Cal Worthington knew how to have fun and sell lots of cars in the process.
Calvin Coolidge was a tight-lipped U.S. president nicknamed “Silent Cal.” He once said, “I will never be hurt by what I have not said.”
Calvin Coolidge “Cal” Worthington made a name for himself as an American car dealer who publicly said and did a lot of crazy things, and didn’t live to regret it. He died the other day at age 92. People had plenty to say about his colorful career.
The southern California dealer’s madcap late-night TV ads ran from the 1950s to 1980s. They affected viewers in many ways, sometimes unwittingly.

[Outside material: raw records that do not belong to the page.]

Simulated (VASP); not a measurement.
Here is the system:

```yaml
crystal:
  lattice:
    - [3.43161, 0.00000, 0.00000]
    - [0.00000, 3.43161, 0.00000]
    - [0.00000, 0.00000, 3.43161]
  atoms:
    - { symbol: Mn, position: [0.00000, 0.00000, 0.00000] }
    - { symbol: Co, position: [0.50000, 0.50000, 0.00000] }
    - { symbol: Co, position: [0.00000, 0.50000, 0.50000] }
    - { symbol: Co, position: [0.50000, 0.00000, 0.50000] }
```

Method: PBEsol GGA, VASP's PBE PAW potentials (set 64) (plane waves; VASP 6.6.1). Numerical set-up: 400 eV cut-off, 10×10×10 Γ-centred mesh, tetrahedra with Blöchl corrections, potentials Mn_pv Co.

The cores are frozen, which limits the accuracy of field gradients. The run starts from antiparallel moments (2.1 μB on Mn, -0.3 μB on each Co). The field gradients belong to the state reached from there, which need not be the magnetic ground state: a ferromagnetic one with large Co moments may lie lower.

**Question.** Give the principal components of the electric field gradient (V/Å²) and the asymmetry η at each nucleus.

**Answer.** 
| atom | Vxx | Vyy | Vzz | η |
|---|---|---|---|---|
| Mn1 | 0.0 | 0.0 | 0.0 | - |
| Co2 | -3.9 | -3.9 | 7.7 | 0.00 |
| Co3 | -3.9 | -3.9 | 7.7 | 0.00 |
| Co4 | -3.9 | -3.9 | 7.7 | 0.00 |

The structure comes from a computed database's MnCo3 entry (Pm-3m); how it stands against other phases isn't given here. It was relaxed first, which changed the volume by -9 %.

For instance, some people on online message boards recalled that as youngsters in California they misinterpreted Worthington's famous jingle, “Go See Cal,” as “Pussy Cow.” Wow. That’s a combo for the animal kingdom.
Speaking of which, appearing in Worthington’s ads was his “dog” Spot that never was a dog. Spot at various times was an elephant, a tiger, lion, snake or some other decidedly undomesticated creature.
When not riding a hippo on TV appearances, Worthington performed stunts, such as standing on his head on the hood of a car (he had to take off his big signature cowboy hat for that one) or perching his 6-ft.-5-in. frame on the wing of a plane in flight.
The Oklahoma-born Worthington had his own country-music show. He appeared on The Tonight Show with Johnny Carson. He played himself in a couple of B-movies, Into the Night and Killer Tomatoes Strike Back.
Worthington’s ads made him a celebrity. They also sold lots of cars. He became a megadealer with 29 stores. He once reigned as the largest single owner of a dealership chain, according to the Sacramento Bee. The Worthington Auto Group still owns four stores in California and Alaska.
Worthington, one of nine kids and a school dropout at age 13, died on his 24,000-acre (9,700 ha) ranch near Sacramento.
He once said he didn’t know how to do many things, but he sure knew how to sell cars. It’s doubtful he could become the head of a big dealership group today. People withbusiness degrees, not a former construction-site water boy (an early “previous employment” entry on Worthington’s resume), typically are first in line for those executive jobs.
Modern dealership advertising occasionally goes for the offbeat angle. “Some dealers more than others are willing to do quirky things today,” TV ad consultant Adam Armbruster tells me. “They are OK with having fun. After all, buying a car should be fun. Lightheartedness can work in dealer advertising. Human nature is timeless.”
Sure it is. But when was the last time you saw a rhino named Spot in a dealer TV spot?